Understanding XGBoost: Principles, Derivation, and Model Parameters

XGBoost is an integrated machine learning algorithm that can be used for various problems such as regression, classification, and ranking, and is widely used in machine learning competitions and industrial fields. Successful cases include: web text classification, customer behavior prediction, sentiment mining, ad click-through rate prediction, malware classification, item classification, risk assessment, and predicting dropout rates for massive online courses.

XGBoost is one of the models that beginners should deeply understand; it connects knowledge points such as decision trees, boosting, and GBDT, and it is highly recommended that everyone try it out themselves. In this article, I will introduce XGBoost from the aspects of XGBoost origins and advantages, model principles and optimization derivation, XGBoost model parameter analysis, tuning examples, and XGBoost visualization.

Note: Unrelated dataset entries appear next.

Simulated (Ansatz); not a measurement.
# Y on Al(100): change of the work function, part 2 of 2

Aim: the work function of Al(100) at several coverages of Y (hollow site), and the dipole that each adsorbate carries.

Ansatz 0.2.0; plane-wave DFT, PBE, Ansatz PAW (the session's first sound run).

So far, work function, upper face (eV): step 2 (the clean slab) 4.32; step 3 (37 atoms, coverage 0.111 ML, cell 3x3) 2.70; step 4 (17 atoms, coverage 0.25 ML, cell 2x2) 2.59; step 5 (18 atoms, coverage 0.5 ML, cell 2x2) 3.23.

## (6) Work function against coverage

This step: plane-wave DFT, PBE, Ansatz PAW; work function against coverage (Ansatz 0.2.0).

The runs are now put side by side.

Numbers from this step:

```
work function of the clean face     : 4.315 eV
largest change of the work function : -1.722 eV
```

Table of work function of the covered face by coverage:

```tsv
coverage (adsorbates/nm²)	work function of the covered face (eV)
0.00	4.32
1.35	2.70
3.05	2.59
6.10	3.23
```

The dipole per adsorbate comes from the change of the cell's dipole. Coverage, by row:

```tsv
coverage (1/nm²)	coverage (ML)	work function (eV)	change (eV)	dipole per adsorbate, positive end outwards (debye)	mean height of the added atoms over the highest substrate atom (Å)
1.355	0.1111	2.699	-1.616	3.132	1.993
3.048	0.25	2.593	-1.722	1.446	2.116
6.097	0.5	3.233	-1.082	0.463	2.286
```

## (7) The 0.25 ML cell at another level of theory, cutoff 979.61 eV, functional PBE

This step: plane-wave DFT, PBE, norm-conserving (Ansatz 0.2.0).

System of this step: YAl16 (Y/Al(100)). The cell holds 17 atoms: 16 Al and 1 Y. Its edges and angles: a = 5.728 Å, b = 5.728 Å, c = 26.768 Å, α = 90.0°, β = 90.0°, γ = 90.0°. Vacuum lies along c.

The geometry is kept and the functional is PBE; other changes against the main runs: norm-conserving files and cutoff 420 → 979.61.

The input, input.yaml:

XGBoost Origins and Advantages

In data modeling, the Boosting method is often used, which combines hundreds or thousands of tree models with low classification accuracy into a highly accurate predictive model. This model iterates continuously, generating a new tree with each iteration. However, when the dataset is complex, it may require thousands of iterations, leading to significant computational bottlenecks.

To address this issue, Dr. Tianqi Chen from the University of Washington developed XGBoost (eXtreme Gradient Boosting), which implements parallel construction of regression trees in C++ through multithreading and improves upon the original Gradient Boosting algorithm, greatly enhancing model training speed and prediction accuracy.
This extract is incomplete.